One of my biggest splurges of the past year was this four-piece beach or sailing ensemble. After years of building a collection, I’ve learned that it’s better to wait for really special things to come to the market instead of buying a lot of miscellaneous bargains. This set is a good example of what I’m saying. I spent more on it than I normally spend on acquisitions, but it was such a great addition to my collection that I just could not resist.

Here are the first two pieces – a playsuit/bathing suit, and a rope belt. The neck with those fabulous nautical flags ties with the same rope as the belt. The belt buckle is plastic, and it is a small miracle that the thing has survived eighty something years.

I was hoping the flags spelled out a secret message, but I could not find a corresponding message for each flag.

This is also the case for the buckle, or at least I could not find it in any of the charts. Maybe I’m asking too much of an already fabulous article.

The pants could be added for a more covered up look. You might have expected the pants to be more like traditional sailor pants with the front flap and two rows of buttons, but the designer was too creative for that.

Instead she gave us one row of buttons on the side front, with a diagonal line to the crotch. You can’t tell from my photo but the opening actually drapes and overlaps an interior piece, and there are straps (barely visible on waistband) that wrap and button. It’s such a great design.

The last piece is a little red jacket, which by itself would look rather plain. But with the flags draped over the neckline and the belt buckle directly below, no other decoration was needed.

Unfortunately, the bathing suit is not in perfect condition. It obviously got much more wear than the other pieces, and there is an area of damage right on the front. When I received this the holes looked much worse, but I did a temporary repair in which I stitched the visible fabric to the lining.  In an interesting twist, I would never have been able to afford this had it been in perfect condition. The trick is to balance fabulousness and rarity with condition. The fact that there were four coordinating pieces really adds to the scarcity. I often see bits and pieces of former sets that have lost their mates. It’s sad, actually.

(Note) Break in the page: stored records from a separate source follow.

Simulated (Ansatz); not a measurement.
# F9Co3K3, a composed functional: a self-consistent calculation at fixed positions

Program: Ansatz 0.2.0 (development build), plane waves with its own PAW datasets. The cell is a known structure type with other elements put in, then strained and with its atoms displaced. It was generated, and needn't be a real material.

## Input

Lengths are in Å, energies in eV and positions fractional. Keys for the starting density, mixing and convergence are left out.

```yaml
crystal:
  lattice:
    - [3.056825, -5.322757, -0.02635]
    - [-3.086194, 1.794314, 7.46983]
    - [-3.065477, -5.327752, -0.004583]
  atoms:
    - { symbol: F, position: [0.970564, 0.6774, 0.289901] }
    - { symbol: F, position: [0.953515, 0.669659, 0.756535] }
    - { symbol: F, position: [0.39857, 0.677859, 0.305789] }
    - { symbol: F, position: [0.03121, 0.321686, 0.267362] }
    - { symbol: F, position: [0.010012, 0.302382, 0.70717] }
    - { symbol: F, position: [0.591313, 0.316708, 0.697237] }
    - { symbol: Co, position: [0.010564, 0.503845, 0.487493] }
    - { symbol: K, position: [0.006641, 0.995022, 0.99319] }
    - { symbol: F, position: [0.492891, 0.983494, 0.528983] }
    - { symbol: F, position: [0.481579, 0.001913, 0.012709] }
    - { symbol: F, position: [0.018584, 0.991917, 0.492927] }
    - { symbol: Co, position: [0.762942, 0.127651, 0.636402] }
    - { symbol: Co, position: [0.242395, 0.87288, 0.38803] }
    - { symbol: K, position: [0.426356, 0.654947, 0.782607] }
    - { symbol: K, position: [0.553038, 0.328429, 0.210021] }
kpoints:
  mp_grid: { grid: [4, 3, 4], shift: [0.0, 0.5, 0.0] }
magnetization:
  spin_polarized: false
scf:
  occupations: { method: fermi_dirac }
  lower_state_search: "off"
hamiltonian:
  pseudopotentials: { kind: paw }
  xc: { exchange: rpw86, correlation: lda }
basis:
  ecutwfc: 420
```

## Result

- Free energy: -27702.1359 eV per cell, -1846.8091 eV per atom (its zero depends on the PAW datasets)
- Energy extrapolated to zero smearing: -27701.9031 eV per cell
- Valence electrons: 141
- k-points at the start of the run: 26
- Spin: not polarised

Can you tell this is a knit? It’s a very finely knit rayon and looks quite similar to the good nylons used by better lingerie companies starting in the late 1940s. It is sometimes hard to tell the difference between knit rayon and the later nylon, and I’ve seen 1930s knit rayon mislabeled by sellers as nylon.

Dating was made easy due to the single label present. This is the label used when products were made in accordance with the National Recovery Act, or NRA. The act was instituted in 1933, but was found to be unconstitutional in 1935, so there is only a three year window in which items with the NRA eagle symbol could have been made.